CIS 033
Mission College Robotics Class Fall 2019
Final Project
Dave Goeke
December 9, 2019




Make a computing cluster from two Raspberry Pi computers


I have read about people making massive clusters with thousands of Pis, and others with two or four. The CIS-033 class presented the opportunity to see if I could learn to make and test a small cluster. In this paper is a description of what I did, lessons learned, problems, workarounds, and finally some programs to test clustering.

The picture below shows two Pi
computers in a cluster, wired to communicate with each other via wired ethernet over a crossover cable. The screen shows execution of a test program to compute pi to 24 digits on the two computers.

Raspberry Pi cluster


Install OS on SD Card


I have two old Raspberry Pi 3 Model B V 1.2 computers. One has working WiFi. The only SD cards I have are 64GB which are problematic according to various web sites including the Pi site. Using the SD Card Formatter and Balena Etcher, programs to format the SD card and copy Raspian on to the card, resulted in an image that was not bootable. Various experiments on my Mac and Linux system were equally unsuccessful. Finally I formatted the cards using an Andriod phone of all things, which created a 28 GB FAT32 partition that I could put Raspian on to and boot from.

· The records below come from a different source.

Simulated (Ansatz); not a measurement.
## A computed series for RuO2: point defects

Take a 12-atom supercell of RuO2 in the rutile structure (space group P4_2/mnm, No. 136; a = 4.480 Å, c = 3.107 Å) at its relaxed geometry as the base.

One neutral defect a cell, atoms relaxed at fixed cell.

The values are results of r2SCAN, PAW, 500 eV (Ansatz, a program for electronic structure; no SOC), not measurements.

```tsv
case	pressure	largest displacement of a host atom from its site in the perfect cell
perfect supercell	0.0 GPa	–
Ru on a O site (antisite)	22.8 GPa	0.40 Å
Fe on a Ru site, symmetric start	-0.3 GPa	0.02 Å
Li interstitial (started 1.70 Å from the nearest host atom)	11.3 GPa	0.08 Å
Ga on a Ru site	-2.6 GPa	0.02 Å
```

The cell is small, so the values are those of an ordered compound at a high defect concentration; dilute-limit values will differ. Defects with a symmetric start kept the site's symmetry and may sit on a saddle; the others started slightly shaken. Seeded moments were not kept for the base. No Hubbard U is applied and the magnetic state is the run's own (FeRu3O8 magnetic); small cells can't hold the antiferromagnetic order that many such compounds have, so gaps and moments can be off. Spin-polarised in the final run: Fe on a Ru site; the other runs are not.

There are too many sites, documents, and videos available on the web explaining how to make a cluster. After several time-consuming experiments I settled on a circa 2012 procedure document from the University of Southampton in the U.K. which seemed appropriately academic and explained clearly enough how to use verification programs that would adequately demonstrate how to test a cluster once built.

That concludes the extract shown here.